The same Being from whom this golden dagger was received was also the great Inspirer of Zarathustra or Zoroaster, Zerdutsch, the leader of the Iranian people. It was Zarathustra who in primeval times (soon after the Atlantean catastrophe) instilled the impulses he was able to bring from the holy Mysteries into the people who felt the urge to apply the power of the human spirit to external culture. Zarathustra was to give new hopes, new vistas of the spiritual world to this people who no longer possessed the ancient Atlantean vision. He opened out the path along which the people were ultimately to realise that the outer sunlight is only the external body of a sublime spiritual Being whom he called Ahura Mazdao, the ‘great’ Aura, in contrast to the 'little' aura of man. Zarathustra wanted to convey that this same Being — then still in remote cosmic distances — would one day descend to the Earth in order to unite His very substance with the Earth and to work on further in the history and evolution of humanity. Thus Zarathustra directed the minds of these people to the same Being who lived later on in history as the Christ.

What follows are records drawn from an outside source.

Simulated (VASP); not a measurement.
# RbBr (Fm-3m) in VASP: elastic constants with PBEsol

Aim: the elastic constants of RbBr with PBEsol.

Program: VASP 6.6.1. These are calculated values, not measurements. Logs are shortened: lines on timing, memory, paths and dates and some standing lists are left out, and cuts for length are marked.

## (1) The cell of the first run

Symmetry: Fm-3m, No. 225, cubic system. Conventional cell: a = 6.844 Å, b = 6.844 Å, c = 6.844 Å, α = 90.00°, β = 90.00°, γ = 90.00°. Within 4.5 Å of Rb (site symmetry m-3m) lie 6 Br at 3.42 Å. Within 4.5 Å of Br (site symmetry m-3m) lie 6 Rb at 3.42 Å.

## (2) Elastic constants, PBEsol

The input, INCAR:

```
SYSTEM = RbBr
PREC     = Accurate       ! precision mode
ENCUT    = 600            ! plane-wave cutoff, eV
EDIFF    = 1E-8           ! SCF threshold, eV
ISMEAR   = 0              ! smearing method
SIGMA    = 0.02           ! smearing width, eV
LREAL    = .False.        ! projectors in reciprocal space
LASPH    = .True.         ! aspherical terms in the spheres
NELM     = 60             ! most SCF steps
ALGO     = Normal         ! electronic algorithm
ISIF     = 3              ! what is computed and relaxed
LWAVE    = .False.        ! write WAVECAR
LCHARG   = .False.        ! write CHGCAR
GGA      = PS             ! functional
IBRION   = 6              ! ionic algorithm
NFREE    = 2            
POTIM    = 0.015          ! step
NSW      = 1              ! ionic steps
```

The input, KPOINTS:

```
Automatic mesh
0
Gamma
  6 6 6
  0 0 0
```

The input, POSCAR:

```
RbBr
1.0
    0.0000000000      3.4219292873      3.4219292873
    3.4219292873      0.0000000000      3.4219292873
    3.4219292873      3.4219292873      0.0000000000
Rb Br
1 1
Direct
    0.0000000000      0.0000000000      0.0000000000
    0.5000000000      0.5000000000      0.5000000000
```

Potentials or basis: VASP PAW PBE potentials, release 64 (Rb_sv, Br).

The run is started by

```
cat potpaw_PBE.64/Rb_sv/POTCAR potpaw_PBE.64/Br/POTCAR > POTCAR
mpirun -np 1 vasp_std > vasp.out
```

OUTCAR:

The mighty achievement of Zarathustra consisted in this: to the new post-Atlantean humanity who had fallen away from the divine worlds, he revealed the path of re-ascent to the spiritual and gave to men the hope of being able to reach the goal, even with forces that had descended to the level of the physical plane. Whereas the ancient Indian attained to the spiritual in its old form through Yoga-training, a new path was to be opened out to men through the teaching of Zarathustra.

Zarathustra had a patron, a figure of great significance. But here I must emphasize that thc date of the Zarathustra of whom I am speaking was said, even by the Greeks, to have been five thousand years before the Trojan War; He is not, therefore, the figure whom external history calls by that name, nor the Zarathustra mentioned as living in the days of Darius.

The original Zarathustra had a patron who can be called Gushnasp — the name that became customary later on.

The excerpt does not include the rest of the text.